From the ground, from the water and from the Expo, each Bassmaster Classic has its own feel. After a while, of course, they blend together a bit, but even a decade or two later, each one has a vignette or a memory that makes it stand out.
As I head into my 12th Classic as a member of the media and my seventh covering it from the water for B.A.S.S., I don’t have a vested stake in any one angler winning, but I do want it to be a memorable event, for all the right reasons. With that established, here are my four wishes for the upcoming rodeo at Grand Lake.
I hope that mechanical gremlins don’t seize the day.
This tournament means so much to every angler in it, whether it’s his first one, his only one, or if he’s already won several. They work hard to get there, and in an event where it often feels like second place is the first loser, the margin between winning and being an also-ran can be small. One wrong decision or one missed fish can be a game changer from which recovery is impossible.

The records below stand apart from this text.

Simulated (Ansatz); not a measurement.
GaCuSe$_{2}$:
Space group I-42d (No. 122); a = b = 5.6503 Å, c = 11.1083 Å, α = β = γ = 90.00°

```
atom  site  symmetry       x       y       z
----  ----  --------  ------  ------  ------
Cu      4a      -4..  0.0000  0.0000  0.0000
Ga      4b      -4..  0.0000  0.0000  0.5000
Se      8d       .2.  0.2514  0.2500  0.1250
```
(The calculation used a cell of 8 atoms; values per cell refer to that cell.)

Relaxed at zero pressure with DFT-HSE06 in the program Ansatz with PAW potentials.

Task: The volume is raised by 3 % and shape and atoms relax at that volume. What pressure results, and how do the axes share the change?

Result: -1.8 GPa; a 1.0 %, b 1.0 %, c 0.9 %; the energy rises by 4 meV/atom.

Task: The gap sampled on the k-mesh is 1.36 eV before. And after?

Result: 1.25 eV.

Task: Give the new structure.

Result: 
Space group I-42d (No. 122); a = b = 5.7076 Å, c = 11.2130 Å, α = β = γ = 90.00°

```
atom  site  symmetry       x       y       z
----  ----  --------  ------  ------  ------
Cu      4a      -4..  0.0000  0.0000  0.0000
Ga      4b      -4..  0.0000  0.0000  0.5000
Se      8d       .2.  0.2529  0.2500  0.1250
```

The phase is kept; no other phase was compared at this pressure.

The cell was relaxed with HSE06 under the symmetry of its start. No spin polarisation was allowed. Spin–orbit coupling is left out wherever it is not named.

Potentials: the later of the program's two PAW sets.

That’s fine, because it’s part of the game in every tournament, but I hope that someone who “loses” by a pound or by 10 pounds can blame it on his own efforts and doesn’t have victory snatched from him because of something outside of his control. Last year, several anglers, including one who ultimately ended up in the Top 10, had mechanical issues throughout the tournament. It happens in one form or another every year, although maybe not to that extent. I can still hope that it doesn’t affect anyone who has a legit shot of winning this year.
I do not include the spectator boat factor as being within the category of “outside of his control.” While the ‘tators will be plentiful at Grand, I expect most of them to be courteous. Any professional angler, or student of Classic history, should know that spectators are going to be present in droves and should build his game plan accordingly.
I hope that technique becomes a focus.
I don’t think that there are many fans of professional fishing who don’t fish, at least occasionally. The reason we care is not just because we’re invested in the personalities but because we enjoy seeing the best of the best ply their trade in something that we care about so deeply. For that reason, the Classics that I enjoy most are the ones where a particular angler figures out a different presentation or utilizes some specific outside-the-ordinary tool to win the whole deal.
Kevin Van Dam winning at the Louisiana Delta in 2011 with the same general lures as everyone else is certainly impressive, but it’s not quite as memorable for me as Kevin Van Dam winning in Pittsburgh in 2005 with an out-of-production jerkbait while everyone else seemed to be casting small plastics and crankbaits or utilizing finesse tactics like dropshotting.
My favorite recent vintage Classic from this perspective occurred in 2004 on Lake Wylie, when Takahiro Omori won with a vintage Bagley’s Balsa crankbait and runner-up Aaron Martens utilized every oddball trick in his tackle box, most of which the others had never seen, to come close.
I hope that the winner does something with the title.
The Classic title is an amazing platform from which to spread a message. It can be in the interest of commerce, in the interest of personal faith, or in any one of a number of other arenas. Of course, once you’ve won the trophy, it’s yours to do as much or as little as you want with it. Want to retire and never be heard from again? That’s your business and your right. It just seems like a waste of a good opportunity to me, one that many others would kill for a chance to utilize.
I hope that it’s close.
A wire-to-wire winner isn’t necessary a bad thing, as long as there are contenders nipping at his heels. But as in any sporting event, the most memorable Classics are the ones whose storylines have twists and turns, hills and dips. Who would’ve foreseen Paul Mueller coming back from nowheresville on Day 1 at Guntersville with a monster bag on Day 2? Who bet the farm on Randy Howell making a last day pivot and taking the crown that same year?
I want the reduced field to go into Sunday with at least 10 anglers still in contention to win. I want the Super Six to show up at the arena on Sunday with butterflies in their stomachs, worrying about their fish barfing up a shad and thereby losing critical weight. I want the winner to be genuinely surprised and shaking when the confetti falls.
One final note: From a purely selfish perspective, I’d love for the weather to be a little more palatable than it was in 2013, when it snowed on practice day and tournament takeoff temps were in the teens. But I don’t wish for any particular weather pattern. There are some anglers who will benefit from inconsistency and others who want perfect, stable weather. It’s always a story in this sport, and what’s good for one may hurt another. While I don’t relish the thought of sitting out there in snow, rain or freezing temperatures, I’ll gladly do that if it means an amazing outcome.